Rule 93. Rape and other forms of sexual violence are prohibited.
Volume II, Chapter 32, Section G.
State practice establishes this rule as a norm of customary international law applicable in both international and non-international armed conflicts.
The prohibition of rape under international humanitarian law was already recognized in the Lieber Code.
While common Article 3 of the Geneva Conventions does not explicitly mention rape or other forms of sexual violence, it prohibits “violence to life and person” including cruel treatment and torture and “outrages upon personal dignity”.
The Third Geneva Convention provides that prisoners of war are in all circumstances entitled to “respect for their persons and their honour”.
The prohibition of “outrages upon personal dignity” is recognized in Additional Protocols I and II as a fundamental guarantee for civilians and persons hors de combat
Article 75 of Additional Protocol I specifies that this prohibition covers in particular “humiliating and degrading treatment, enforced prostitution and any form of indecent assault”, while Article 4 of Additional Protocol II specifically adds “rape” to this list.
The Fourth Geneva Convention and Additional Protocol I require protection for women and children against rape, enforced prostitution or any other form of indecent assault.
Rape, enforced prostitution and any form of indecent assault are war crimes under the Statutes of the International Criminal Tribunal for Rwanda and of the Special Court for Sierra Leone.
The expressions “outrages upon personal dignity” and “any form of indecent assault” refer to any form of sexual violence. Under the Statute of the International Criminal Court, “committing rape, sexual slavery, enforced prostitution, forced pregnancy … enforced sterilization, or any other form of sexual violence” also constituting a grave breach of the Geneva Conventions or also constituting a serious violation of common Article 3 of the Geneva Conventions constitutes a war crime in international and non-international armed conflicts respectively.

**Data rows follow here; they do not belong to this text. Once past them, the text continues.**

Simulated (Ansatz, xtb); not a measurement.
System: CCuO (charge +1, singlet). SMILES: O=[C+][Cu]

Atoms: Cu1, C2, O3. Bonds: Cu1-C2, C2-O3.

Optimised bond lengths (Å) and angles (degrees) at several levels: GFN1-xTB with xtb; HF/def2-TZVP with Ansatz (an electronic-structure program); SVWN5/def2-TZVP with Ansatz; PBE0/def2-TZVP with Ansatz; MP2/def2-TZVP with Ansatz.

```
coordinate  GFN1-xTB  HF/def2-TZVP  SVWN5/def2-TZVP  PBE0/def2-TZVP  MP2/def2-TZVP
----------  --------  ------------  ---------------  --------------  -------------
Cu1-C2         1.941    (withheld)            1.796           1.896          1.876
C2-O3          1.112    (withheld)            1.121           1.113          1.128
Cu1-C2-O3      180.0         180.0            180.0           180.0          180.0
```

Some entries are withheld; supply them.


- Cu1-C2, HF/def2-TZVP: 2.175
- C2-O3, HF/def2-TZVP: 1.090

Furthermore, “rape, sexual slavery, enforced prostitution, forced pregnancy, enforced sterilization, or any other form of sexual violence of comparable gravity” constitutes a crime against humanity under the Statute of the International Criminal Court and “rape” constitutes a crime against humanity under the Statutes of the International Criminal Tribunals for the former Yugoslavia and Rwanda.
Numerous military manuals state that rape, enforced prostitution and indecent assault are prohibited and many of them specify that these acts are war crimes.
The legislation of many States provides that rape and other forms of sexual violence are war crimes.
National case-law has confirmed that rape constitutes a war crime, as early as 1946 in the Takashi Sakai case
before the War Crimes Military Tribunal of the Chinese Ministry of National Defence.
In the John Schultz case
in 1952, the US Court of Military Appeals held that rape was a “crime universally recognized as properly punishable under the law of war”.
Violations of the prohibition of rape and other forms of sexual violence have been widely condemned by States and international organizations.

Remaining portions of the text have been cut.